During his time at the Section, Ron not only made a commitment to the PGA's largest section but to many worthy organizations as well. This includes Play Golf America, Patriot Golf Day and the Folds of Honor Foundation, The First Tee, Adaptive Golf, and Drive, Chip and Putt - a program he still volunteers with at the Section level even after his retirement in 2015. While at the Section, Ron was also a member of several committees: Executive Director, Play Golf America, Scholarship, Communications, Awards and Honors, Hall of Fame, Finance, Education, Code of Ethics, and Sponsors.
Adding to these accolades are also supplemental awards and achievements that Ron has earned over the years including, The President's Council Award on Growing the Game from 2005-2007, leading the Carolinas PGA Section to win a National Herb Graffis Award in 2007, launching the Section's Merchandise Show, and on top of that, being a chief supporter for the Folds of Honor Foundation, of which he helped the Section to garner over $3 million in donations over nine years. Ron was inducted into the CPGA Hall of Fame in 2016.
Schmid remarked, "This really caught me off guard, having been out of the business for two and a half years." Ironically, Schmid was on the way to teach at the First Tee, when the call came in.

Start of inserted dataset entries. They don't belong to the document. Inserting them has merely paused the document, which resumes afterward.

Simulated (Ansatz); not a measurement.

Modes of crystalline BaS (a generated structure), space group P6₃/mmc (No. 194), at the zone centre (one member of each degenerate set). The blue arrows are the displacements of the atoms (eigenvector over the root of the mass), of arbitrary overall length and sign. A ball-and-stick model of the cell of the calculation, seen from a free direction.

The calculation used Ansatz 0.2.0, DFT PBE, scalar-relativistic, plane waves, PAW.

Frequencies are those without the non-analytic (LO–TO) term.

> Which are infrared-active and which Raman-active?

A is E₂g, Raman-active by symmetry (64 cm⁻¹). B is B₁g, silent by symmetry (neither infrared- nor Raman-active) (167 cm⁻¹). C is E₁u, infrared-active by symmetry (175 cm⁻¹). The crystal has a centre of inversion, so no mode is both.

"I have always admired Ron for his leadership and dedication to the game, "said NC GCOA President Del Ratcliffe, PGA. "It's great to honor someone who really made a difference."
Course of the Year Award
Sedgefield Country Club has been named the 2018 "Course of the Year" by the North Carolina GCOA. This award was presented to Beverly Marler of McConnell Golf, in recognition of outstanding business success over the past year - in reality, it was a matter of achieving redemption.
Sedgefield CC gets annual exposure to millions of golfers nationwide during the Wyndham Championship, one of the PGA Tour's longest running events. This year, like many other courses in NC, extensive winterkill seriously damaged the golf course, with its all-bermuda grassing. Could they recover and showcase a beautiful course on TV? Yes they did, and it's an interesting story!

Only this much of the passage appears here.